On the flip side, it’s somehow easier to get people to attend scheduled meetings.

  • jjjalljs@ttrpg.network
    37·
    3 days ago

    Running games has definitely helped me run meetings.

    • Establish turn order.
    • let people finish their thought instead of immediately following some dumbass tangent
    • take notes
    • phase@lemmy.8th.world
      23·
      3 days ago

      In my domain (IT, with On-Call), there’s a practice called “Wheel of Misfortunes” or “Game hour”. This is in fact a short TTRPG session to simulate incident. This works very well. I am a paid DM 1h per week for my colleagues :)

      • kvadd@lemmy.world
        6·
        3 days ago

        I would love to hear more about this if you can go in to more details?
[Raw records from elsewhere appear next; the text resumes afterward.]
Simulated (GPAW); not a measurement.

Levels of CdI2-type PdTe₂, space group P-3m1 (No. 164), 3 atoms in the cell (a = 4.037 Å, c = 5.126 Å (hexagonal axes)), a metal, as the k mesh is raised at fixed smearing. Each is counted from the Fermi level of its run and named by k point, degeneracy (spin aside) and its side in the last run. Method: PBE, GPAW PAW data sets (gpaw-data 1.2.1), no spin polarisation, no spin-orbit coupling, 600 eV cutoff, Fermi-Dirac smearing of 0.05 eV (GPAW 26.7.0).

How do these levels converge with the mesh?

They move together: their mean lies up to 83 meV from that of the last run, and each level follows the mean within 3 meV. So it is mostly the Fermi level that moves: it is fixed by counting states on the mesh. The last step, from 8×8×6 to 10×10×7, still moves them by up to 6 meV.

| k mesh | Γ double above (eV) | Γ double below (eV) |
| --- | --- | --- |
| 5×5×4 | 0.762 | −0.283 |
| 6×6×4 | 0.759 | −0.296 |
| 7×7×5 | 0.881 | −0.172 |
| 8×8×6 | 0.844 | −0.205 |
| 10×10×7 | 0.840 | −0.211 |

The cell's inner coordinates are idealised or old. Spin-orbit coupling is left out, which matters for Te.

      • ilinamorato@lemmy.world
        4·
        3 days ago

        Oh neat, our team does this but we call it “WTF Wednesday.” Usually the most senior engineer digs back into our incident log and tries to reproduce it in our dev environment, and we live-solve with him playing the role of the customer.

        • phase@lemmy.8th.worldEnglish
          2·
          3 days ago

          It is the same thing. In our case it’s not attached to the seniority. The person ending their shifts replays its incident when there has been one, with the person who is taking the pager after them. We are deeper in the infrastructure so we don’t have customers but we roleplay stakeholders (lead/head, principals, developer). My favorite is the person who has experienced something wrong but it is only this person and bad luck :P

          • ilinamorato@lemmy.world
            3·
            3 days ago

            Yeah, I think the goal is to eventually make it irrespective of seniority, but right now he’s the only one with 15+ years of institutional knowledge on the application, so he’s trying to pass on as much as he can to reduce our bus factor.